The Linux Kernel Mailing List
 help / color / mirror / Atom feed
* [PATCH rdma-next v1 0/2] RDMA: fix cross-NIC same-host IPv6 RDMA-CM connect
@ 2026-06-15 17:46 Alex Timofeyev
  2026-06-15 17:46 ` [PATCH rdma-next v1 1/2] RDMA/core: use destination netdev MAC for cross-NIC same-host local dst Alex Timofeyev
                   ` (2 more replies)
  0 siblings, 3 replies; 4+ messages in thread
From: Alex Timofeyev @ 2026-06-15 17:46 UTC (permalink / raw)
  To: Jason Gunthorpe, Leon Romanovsky, linux-rdma
  Cc: Parav Pandit, Edward Srouji, Vlad Dumitrescu, stable,
	linux-kernel

RDMA-CM cannot establish an IPv6 RoCEv2 connection between two NICs that
live on the same host. This shows up on hosts that pin one process per
NUMA-local NIC and let those processes talk to each other over each NIC's
global IPv6 GID (e.g. a storage daemon with one engine per NUMA node on
dual ConnectX-7). rdma_resolve_addr() and ib_send_cm_req() both return
success, but the destination NIC silently drops the frame and the peer
never sees the REQ; the connection times out.

The bug has two halves, one on each side of the connection:

1) Send side (patch 1, drivers/infiniband/core/addr.c)

   When the destination address is local, addr_resolve_neigh() copies the
   *source* device's MAC into the path record's destination MAC. That is
   right for true loopback (same netdev), but for a destination that lives
   on a different netdev of the same host the destination NIC will not
   accept a frame addressed to the source NIC's MAC and drops it in HW.
   The fix resolves the netdev that owns the destination address and uses
   its MAC.

2) Receive side (patch 2, drivers/infiniband/core/cma.c)

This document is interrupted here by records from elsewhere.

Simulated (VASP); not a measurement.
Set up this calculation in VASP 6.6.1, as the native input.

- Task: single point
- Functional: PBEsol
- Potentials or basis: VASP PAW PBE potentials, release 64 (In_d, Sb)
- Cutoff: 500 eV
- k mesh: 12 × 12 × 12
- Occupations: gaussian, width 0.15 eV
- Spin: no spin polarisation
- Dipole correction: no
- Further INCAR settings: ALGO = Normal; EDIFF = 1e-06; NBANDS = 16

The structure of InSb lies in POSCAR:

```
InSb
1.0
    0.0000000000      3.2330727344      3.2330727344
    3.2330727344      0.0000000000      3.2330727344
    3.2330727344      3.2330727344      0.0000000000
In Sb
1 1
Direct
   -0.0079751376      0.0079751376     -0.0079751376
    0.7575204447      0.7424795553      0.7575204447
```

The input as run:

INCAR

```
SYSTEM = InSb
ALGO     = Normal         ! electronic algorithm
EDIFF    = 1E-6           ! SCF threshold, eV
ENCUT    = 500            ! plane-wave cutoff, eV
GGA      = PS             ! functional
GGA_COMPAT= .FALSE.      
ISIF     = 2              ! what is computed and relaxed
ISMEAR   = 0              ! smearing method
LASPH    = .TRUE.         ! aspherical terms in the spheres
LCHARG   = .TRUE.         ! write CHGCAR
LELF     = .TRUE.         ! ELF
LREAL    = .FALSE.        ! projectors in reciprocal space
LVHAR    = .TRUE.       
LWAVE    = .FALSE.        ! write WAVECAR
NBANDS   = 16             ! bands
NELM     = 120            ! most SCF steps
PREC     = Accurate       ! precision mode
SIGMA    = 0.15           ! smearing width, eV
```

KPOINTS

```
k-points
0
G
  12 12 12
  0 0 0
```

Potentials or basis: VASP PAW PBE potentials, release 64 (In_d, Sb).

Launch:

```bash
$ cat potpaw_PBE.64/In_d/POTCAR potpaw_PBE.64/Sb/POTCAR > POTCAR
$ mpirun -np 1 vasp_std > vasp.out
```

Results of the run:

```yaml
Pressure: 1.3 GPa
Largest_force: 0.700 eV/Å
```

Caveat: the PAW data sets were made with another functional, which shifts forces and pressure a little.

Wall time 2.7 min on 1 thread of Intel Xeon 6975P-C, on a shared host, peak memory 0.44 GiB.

   Once the REQ does reach the peer, validate_ipv6_net_dev() rejects it:
   rt6_lookup() of a same-host destination collapses onto the loopback
   netdev, so the strict rt6i_idev->dev == net_dev check fails with
   -EHOSTUNREACH even though the REQ arrived on the right net_dev. The fix
   accepts an RTF_LOCAL route when net_dev itself owns the listener
   address. This half is only observable once patch 1 lets the REQ arrive.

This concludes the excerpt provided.